I have been extremely fortunate throughout my career as an artist, to pursue whatever I want to. That is, unless I need money! But when it comes to the money part, I find it almost amusing to consider systems of evaluation.
When one is engaged in a craft based art, a frequent question becomes, “How long did it take you to make that?” With the idea more time spent, the more value obtained, rather like the electrician’s bill.
But here is the thing. The craft is essential, a mark of something finely considered, made via a deep experience with methods and materials. It has value, unless you compare it with goods made in China or other competitive places and sold en masse at low cost outlets.
Your average audience is not equipped to contemplate the difference between skillfully (albeit hastily) stitched pretty things, and your MFA differentiated specialty. Your loss.
When I speak to folks about why some of my work is so relatively expensive (heck, I am not world famous like Mr Picasso), I can only offer up what my vision of art is.
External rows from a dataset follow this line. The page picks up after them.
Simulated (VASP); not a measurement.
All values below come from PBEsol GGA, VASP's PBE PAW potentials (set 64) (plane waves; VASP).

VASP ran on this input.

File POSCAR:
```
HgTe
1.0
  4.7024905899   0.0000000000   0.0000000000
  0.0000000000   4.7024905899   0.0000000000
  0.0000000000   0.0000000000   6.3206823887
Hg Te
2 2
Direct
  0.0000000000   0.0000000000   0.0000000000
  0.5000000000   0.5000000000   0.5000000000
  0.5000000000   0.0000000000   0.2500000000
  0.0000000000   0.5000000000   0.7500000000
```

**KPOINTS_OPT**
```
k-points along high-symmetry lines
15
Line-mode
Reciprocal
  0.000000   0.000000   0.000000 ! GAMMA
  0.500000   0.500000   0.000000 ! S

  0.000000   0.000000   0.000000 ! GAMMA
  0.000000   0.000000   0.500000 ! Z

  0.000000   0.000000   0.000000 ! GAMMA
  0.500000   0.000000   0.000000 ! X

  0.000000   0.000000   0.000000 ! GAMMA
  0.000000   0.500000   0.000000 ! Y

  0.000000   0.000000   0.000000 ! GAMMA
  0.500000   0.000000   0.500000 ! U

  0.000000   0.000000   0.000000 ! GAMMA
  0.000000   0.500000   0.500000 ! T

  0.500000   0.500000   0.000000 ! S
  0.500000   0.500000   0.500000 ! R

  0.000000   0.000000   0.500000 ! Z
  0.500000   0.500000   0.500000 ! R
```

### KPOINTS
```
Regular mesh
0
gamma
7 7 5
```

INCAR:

Art is the magic. It is whatever helps the maker to transcend everyday vision into something so meaningful that it takes your breath, or it reiterates your dreams, or it projects you to a different dimension of being.
Your questioner, then, can base her decision as to whether or not to purchase based on any of the following:
how long it took you to make it. This must inevitably be valued at less than her own hourly value at her profession.
or, the relative value of the materials you used (not silk? Why not?)
or, trend. (Sigh)
or, the near orgasmic experience of looking into a world which has real meaning to her (regardless of artist’s intent!)
I write this tonight as I am spending time stitching closed sachets, made of fabric digitally printed to my own design, derived from highly labor intensive tapestries, and stuffing them full of glorious dried lavender. Deep pleasure in the making. Hardly worthwhile to make, based on cost of materials and minimum wage. Selling at $20 each, a huge expense, and a relative loss. I am paying you to buy them: the scent is true glory and magic.
I am with you all the way, Laura.
So well expressed! But you forgot to mention the joy of walking into a room and seeing the brilliant burst of color you have brought to it, the transportation you give us to a world of brightness and whimsey and play. For that I am eternally grateful. Thank you, Laura!
I agree. Your items are beautiful and are well worth your asking price.